ATLANTA (Reuters) - From rising wages to a slowdown in housing, economic evidence is mounting that the U.S. Federal Reserve is at or near a neutral level of interest rates where it can take stock of where the economy stands before deciding on its next moves, Cleveland Federal Reserve president Loretta Mester said on Friday.
The comments from a usually hawkish reserve bank president, made in an interview on the sidelines of the American Economic Association annual meeting, add to the sense that the roughly quarterly pace of rate hikes enacted by the Fed for the past two years may take a pause this year absent a surprise jump in inflation or faster-than-expected economic growth.
“We are in a new world,” Mester said, where the obvious need to raise rates has given way to a situation where economic growth is expected to slow, wages are rising on the basis of low unemployment, interest rate sensitive sectors of the economy like housing have ebbed, and the unemployment rate has roughly “stabilized” at a low level.
Taken together, Mester said, those are the sorts of developments one would expect in an economy where interest rates were near a neutral level that was neither encouraging nor holding back economic activity.
“We really need to be looking at the data and having the economy tell us, do we need to move more? Do we need to move more, faster? Can we wait?” Mester said. “We should take our time and assess....We may be where we need to be.”
Overall, she said she felt the Fed was in a “really good spot.”
Mester, reiterating comments by Fed Chairman Jerome Powell earlier in the day, said she was also paying careful attention to recent volatility in financial markets, both for the information that may convey about economic risks, and for the risks volatility itself could produce if it starts to undermine economic confidence.
“Obviously that is something you want to pay attention to,” Mester said. But she said the turbulence may also stem from a different view of the economy than that shared by many Fed officials who feel confident U.S. growth will remain on track for the next year, with labor markets still strong.
“What does what is going on in the financial markets tell you about the fundamentals? That is an open question,” Mester said.

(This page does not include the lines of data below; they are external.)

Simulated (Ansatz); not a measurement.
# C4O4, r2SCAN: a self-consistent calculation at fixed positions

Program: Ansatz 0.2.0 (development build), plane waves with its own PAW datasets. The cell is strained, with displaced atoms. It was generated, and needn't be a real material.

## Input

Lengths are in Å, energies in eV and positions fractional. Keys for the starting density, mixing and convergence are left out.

“My interpretation is that the markets did see and put emphasis on the downside risks to growth and some of the softening data coming out of China and some of the European countries. On the other hand the economic fundamentals and today’s labor market report supports a view that the U.S. economy is still on sound footing.”
Stocks surged on Friday after the Labor Department reported U.S. firms created 312,000 jobs in December, and Powell said the Fed would be flexible in deciding on any further rate increases.
(This version of the story corrects “next year” in original to “this year”, in second paragraph)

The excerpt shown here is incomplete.